Welcome to my Blurty journal.. I decided that I'm opening a brand new chapter of my life, and want a documentation. Seeing as I type 100+ words a minute, and I'm too lazy to actually pick up a pen and record each moment of my life.. the internet seemed a perfect spot for my thoughts. Also, I don't want to be completely secret about everything, but I don't want ones close enough to me to actually know what's going on. Voila, my Blurty journal was born.

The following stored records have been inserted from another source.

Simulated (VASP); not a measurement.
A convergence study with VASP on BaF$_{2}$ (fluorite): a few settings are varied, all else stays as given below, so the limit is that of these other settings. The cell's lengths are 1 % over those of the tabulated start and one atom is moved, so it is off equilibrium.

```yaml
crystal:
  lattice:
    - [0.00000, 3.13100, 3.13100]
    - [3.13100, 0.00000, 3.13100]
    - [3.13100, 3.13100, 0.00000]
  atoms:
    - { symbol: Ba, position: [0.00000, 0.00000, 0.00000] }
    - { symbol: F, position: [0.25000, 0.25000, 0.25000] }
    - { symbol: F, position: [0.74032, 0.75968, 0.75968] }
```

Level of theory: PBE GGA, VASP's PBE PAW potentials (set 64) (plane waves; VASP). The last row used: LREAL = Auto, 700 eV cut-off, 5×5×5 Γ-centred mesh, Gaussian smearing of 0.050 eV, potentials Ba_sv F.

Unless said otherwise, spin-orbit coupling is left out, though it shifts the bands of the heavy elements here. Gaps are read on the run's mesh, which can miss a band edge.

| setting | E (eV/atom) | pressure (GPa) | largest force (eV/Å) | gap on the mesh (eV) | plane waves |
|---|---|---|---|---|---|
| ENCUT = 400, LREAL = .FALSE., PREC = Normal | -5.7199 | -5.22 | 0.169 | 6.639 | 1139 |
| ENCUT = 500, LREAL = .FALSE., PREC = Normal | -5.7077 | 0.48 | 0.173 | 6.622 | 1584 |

Just to get off to a little start of who I am.. my name is Rosalind, Rosie for short. I am 19 years old, live in a small town, dance is my life.. and I have/(had?) some great friends. I'm a strong and independent person, yet I don't think I could make it on my own. Well.. it's not necessarily that I can't make it on my own.. more of the fact that I wouldn't want to. Though, I wouldn't mind it.. I just don't want to. If that makes any sense. Oh yeah, I ramble. :) Music is my life. I enjoy singing (though I'm not too great at it), and even though I love to perform (as in dancing), I'm terribly shy. Hey.. it's always the quiet ones you gotta watch out for, right?

I believe I'm at the point in my life where experimentation is okay.. I drink, I've tried smoking, I've even attempted drugs (and by drugs, I mean marijuana.. nothing too terrible. Hey, it's legal in Canada.... OKAY?!). I've never popped pills, never given myself shots, and never sniffed anything up my nose. I'm smarter than that. I don't want to ruin any chances I have of going somewhere with my life. I just want to have fun.

I had some pretty great friends. I had a bestfriend once.. he was a boy, and we got really close (as friends, and nothing more). But then, this girl who he's known since they were really little.. she's very posessive of him, and got extremely jealous. She decided that her main goal in life was to make everyone despise me. It worked for a lot of people. The rumors overflowed. The people I would've considered my closest friends even believed them.. and when they confronted me and I told them the truth.. they told me that I was in denial and they wanted nothing to do with me. I had to literally rebuild my life as I knew it from scratch. I'm not going to lie about it, I told people the truth about things that were true.. and told them the truth about things that weren't.

I do have one problem most people talked about (kind of).. but it wasn't for the world to know. And nobody even knew. It just happened to be something she created in her imagination that fit with the current situation. I do have some eating problems and weight issues. But that's nothing to attack a person for. Though I was being confronted about my apparent alcohol, drug, bi-curious, and sex issues. None of which were true. But hey.. you can't compete with a person's imagination. It's much too strong. And much too creative.

The friends I have now are amazing. The ones I still have from before the ordeal are even more amazing. I can literally count my true friends on one hand, as mom always said I'd be able to. And I love them to death. Without them.. I'd have lost my sanity for sure.

I even like a boy right now.. but there is one big problem. He's my friend's ex-boyfriend. It sucks, because it's one of the only times I've ever been happy.. but I don't know what to do. I don't think she'd mind, because she broke up with him AND it's been a while.. but I still don't know. I've yet to talk to her about it, because I'm afraid of her reaction. Though I suppose the longer I wait, the worse it will get. Or worse yet, she'll hear it from someone else. Eep. I guess I should talk to her.. but I'm still afraid. I don't want to lose another friend. I love her more than anything.. and she loves me.. so you'd think she'd understand. But.. I don't know. I just don't know. The only problem with this boy is that we don't really talk much.. like, sometimes we can get on a good discussion.. but other times it's just silence and filler conversation. I'm going to wait to talk to her until I know for sure that something good will come out of this. Because if I talk to her and she gets mad, then he's like "Just kidding, this isn't going to work." Then I'll have lost two people.. and what good would come of that? Nothing. I guess I'll just let things play themselves out.

But I have self-esteem issues, and sometimes think he's just using me to get back at her. I always think everyone and everything is out to get me. I don't necessarily push people out.. I just never let them in to begin with.